From Botswana, with love and wisdom

It’s been early Christmas at my house for a few weeks now, with new books from favorite authors arriving in a steady stream. If you want to buy books as Christmas presents for friends or for yourself, the publishers are doing their best to give you plenty of worthwhile possibilities. Here’s one near the top of my list.

Reviewed by Linda C. Brinson

THE MINOR ADJUSTMENT BEAUTY SALON. By Alexander McCall Smith. Pantheon. 242 pages. $24.95.

Alexander McCall Smith’s deceptively simple tales about Mma Precious Ramotswe and her No. 1 Ladies’ Detective Agency in Botswana are good for the soul. Usually, not a lot happens that would make headlines or even the police blotter, but when you reach the end of the book you nod and smile, spirits lifted. You might even be a little wiser – a little more like Mma Ramotswe.

This 14th novel in the series is another gem. McCall Smith’s prose is, like the stories he spins, elegant in its simplicity. Without belaboring the facts or details, he gives us a vivid, loving picture of Botswana. By letting us spend time with his endearing yet utterly human characters, he imparts insight into what’s important – without ever seeming to preach or teach. And he amuses us by gently describing people’s foibles.

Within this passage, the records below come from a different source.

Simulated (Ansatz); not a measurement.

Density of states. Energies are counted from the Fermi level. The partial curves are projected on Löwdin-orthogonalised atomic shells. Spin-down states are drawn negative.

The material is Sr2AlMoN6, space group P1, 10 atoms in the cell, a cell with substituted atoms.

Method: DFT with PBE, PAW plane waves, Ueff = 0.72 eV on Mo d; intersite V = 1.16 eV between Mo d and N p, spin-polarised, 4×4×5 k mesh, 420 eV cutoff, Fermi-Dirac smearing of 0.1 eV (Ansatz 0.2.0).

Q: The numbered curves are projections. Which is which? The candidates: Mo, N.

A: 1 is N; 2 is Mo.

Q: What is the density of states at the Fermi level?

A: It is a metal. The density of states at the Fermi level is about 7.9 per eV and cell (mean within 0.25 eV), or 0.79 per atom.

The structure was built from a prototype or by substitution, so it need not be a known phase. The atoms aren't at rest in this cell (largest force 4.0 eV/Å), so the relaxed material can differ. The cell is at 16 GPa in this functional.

The adjective “sweet” often shows up in reviews of books in this series, and it is apt in many ways. Yet the stories are not syrupy or unrealistic. Mma Ramotswe, for all her endearing qualities that may seem at times like naiveté, has learned life’s hard lessons. She knows that some people are just bad, or at least act badly. She gives people the benefit of the doubt when she can, but she also figures out how to deal with them when necessary.

This time, she’s hired by the lawyer who is the executor of a farmer’s estate to find out if the apparent heir is who he says he is. And the proprietor of the Minor Adjustment Beauty Salon asks her to find out who is trying to sabotage her new business.

Of course, in both these cases, things turn out to be more complicated than they at first seem. And Mma Ramotswe feels handicapped in her investigations because she is missing her regular consultations over cups of tea with her assistant, Grace Makutsi, who, has quite surprisingly given birth to a son. Meanwhile, Mr. J.L.B. Matekoni, sensing the low spirits plaguing his wife, Mma Ramotswe, sets out to become a more modern husband.

By story’s end, the reader, along with the characters, has grown in understanding about marriage, family, love, loyalty, justice – about, in a word, life.